Don’t Overcomplicate Climate Changeby Elena Philipova, Director of Sustainable Finance at the London Stock Exchange Group (LSEG) June 14, 2022
Asset managers can contribute most to a sustainable economy by sticking to a policy of steadily reducing their portfolios’ carbon emissions.
The November 2021 climate change summit in Glasgow (COP26) brought home the urgency of addressing global warming.
COP26 participants said that limiting warming to 1.5°C by 2050 requires rapid, deep and sustained reductions in global greenhouse gas emissions.
These include a cut in CO2 emissions of 45 percent by 2030 relative to the 2010 level, and to net-zero by mid-century.
The COP26 alarm bells are sounding even louder six months on from the Glasgow conference.
Researchers at the UK’s Met Office said this month that there’s now around a fifty-fifty chance that the world will warm by more than 1.5C in the next five years.
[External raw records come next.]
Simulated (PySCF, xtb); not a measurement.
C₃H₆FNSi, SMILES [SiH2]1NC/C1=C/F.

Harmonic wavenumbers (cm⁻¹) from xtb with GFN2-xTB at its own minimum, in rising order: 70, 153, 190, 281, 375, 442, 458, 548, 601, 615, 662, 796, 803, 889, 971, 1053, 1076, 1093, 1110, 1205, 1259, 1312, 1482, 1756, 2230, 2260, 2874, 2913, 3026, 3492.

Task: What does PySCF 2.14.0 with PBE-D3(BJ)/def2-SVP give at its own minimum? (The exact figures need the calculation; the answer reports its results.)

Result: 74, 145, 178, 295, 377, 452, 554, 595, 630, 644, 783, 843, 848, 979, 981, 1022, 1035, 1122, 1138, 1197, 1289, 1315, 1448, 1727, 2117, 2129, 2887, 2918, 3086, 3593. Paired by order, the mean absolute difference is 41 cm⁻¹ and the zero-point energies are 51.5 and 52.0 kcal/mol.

And it’s almost certain that 2022-2026 will see a new record warmest year, they say.
Asset owners, asset managers and greenwashing concerns
Asset managers have a big say in our response to this alarming forecast.
Via the investment products they develop and distribute, they help direct long-term savings towards more sustainable businesses and activities.
Asset managers also sit downstream from the institutional owners of large savings pools, who are becoming increasingly vocal about their climate change objectives.
The Net Zero Asset Owners Alliance (NZAOA), which controls an aggregate $10.4trn in assets, has recently said it wants to work more closely with asset managers, saying it wants to make sure both groups’ stewardship activities and public messaging are aligned.
Does this statement hint at a previous lack of focus in the asset management community? Possibly.
Undoubtedly, some asset managers have in the past struggled to define and label their environmental, social and governance-focused (ESG) investment products.
This derives from the fact that, when it comes to sustainable investing, there are no industry-wide definitions, standards and transparency requirements.
Getting the design of ESG products wrong is not just a matter of a lack of impact. It carries severe reputational—and even financial—risks for the firms concerned.
Around half of UK financial advisers surveyed late last year said that asset managers should face fines for so-called “greenwashing”—providing misleading information about their green credentials to bolster their reputation and increase fund sales.
Don’t overcomplicate climate change
Asset managers can best address these concerns by sticking to their decarbonisation goals. It’s not necessary to overcomplicate climate change, as financial markets have perhaps tended to do in the past.
And the most effective way to measure investors’ impact on the climate and their progress towards a net zero goal is to track their portfolio emissions.
Regulations are already pushing asset managers in this direction. For example, climate benchmarks are playing an increasingly important role in policymaking.
In 2020, the European Commission set out minimum standards for the so-called Paris-Aligned and Climate Transition benchmarks.
Paris-Aligned benchmarks set a goal of a 50 percent reduction in carbon emissions, with a minimum year-on-year decarbonisation rate of 7 percent. Climate Transition benchmarks decarbonise at the same pace but with a lower eventual emissions reduction target.
FTSE Russell has developed a Paris-aligned version of its flagship FTSE All-World index, which excludes companies producing high emissions or involved in controversial activities, as well as boosting green revenues and incentivising better corporate management.
Asset managers can also now access more sophisticated portfolio decarbonisation tools.
For example, the Carbon Footprint template, available in Refinitiv Eikon’s Portfolio Analytics app, helps asset managers calculate the carbon exposure of a portfolio and to report the associated data.
The template offers a weighted view of carbon emission exposures, allowing investors to quickly identify which companies in the portfolio have the greatest intensity of carbon emissions—both reported and estimated.
We need step-by-step change
In addressing climate change, long-term goals are important. But just as we can individually make small contributions to sustainability by modifying our consumption patterns, reducing our use of plastics and recycling what we can, a step-by-step change that will have the most effect in the battle with global warming.
This is particularly true, given that there’s recently been disagreement about science-based climate change targets and the methodologies used to reach them. Unfortunately, using the language of commitments to show we’re making a difference can also be used as an excuse to delay action.
So let’s stick to evidence-based methods. And taking actions today, with an impact on the existing real economy, is what we should all be trying to do.